A student shows off her work to the judges in the 2010 UMM Fashion Trashion show
A student shows off her work to the judges in the 2010 UMM Fashion Trashion show

Friday was the second annual Fashion Trashion show, where a number of UMM’s Studio Art students grace the runway modeling outfits they’ve constructed primarily from recycled, reclaimed, and re-used materials. Jess Larson was kind enough to ask me to take pictures again (I shot the first show last year).

I did indeed take a bunch of photos, and posted just over 600 of the least blurry of them on Flickr yesterday. This is no big deal – I do lots of events and post piles of photos like this all the time.

Except this time the view count just went totally through the roof. My events account typically gets a few hundred views a day, with small spikes when I post a new set. 1,000 views, though, would be a big day for that account.

I’ve had over 5,000 views today, the vast majority of which have been on the Fashion Trashion photos.

Graph showing the huge spike in views in the last day
A bit of a spike in views, eh?

I’m quite thoroughly gobsmacked, and not entirely sure where all the traffic is coming from. I’m thinking a lot of it is via Twitter, but it’s not really clear.

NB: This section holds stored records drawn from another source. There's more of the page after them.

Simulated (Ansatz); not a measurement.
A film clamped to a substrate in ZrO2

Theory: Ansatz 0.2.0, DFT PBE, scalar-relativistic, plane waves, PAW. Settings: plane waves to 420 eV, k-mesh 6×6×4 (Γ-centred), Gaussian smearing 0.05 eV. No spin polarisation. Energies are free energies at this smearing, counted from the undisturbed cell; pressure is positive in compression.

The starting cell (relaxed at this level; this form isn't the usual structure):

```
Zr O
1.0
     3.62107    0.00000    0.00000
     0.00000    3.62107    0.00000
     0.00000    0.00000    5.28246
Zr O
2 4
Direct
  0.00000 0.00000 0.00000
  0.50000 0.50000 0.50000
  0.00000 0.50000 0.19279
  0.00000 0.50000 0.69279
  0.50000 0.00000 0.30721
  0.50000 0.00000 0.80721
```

I suspect that the total lifetime views of my photographs pre-digital/Flickr might have been than 5,000, so to have 5,000 views of my work in one day is pretty amazing. I’m most grateful for the attention – thanks!

Flickr’s “day” just rolled over, and we peaked at 5,600 views for the 24 hour period. I’ve probably never seen anything close to that, and may never again. Crazy.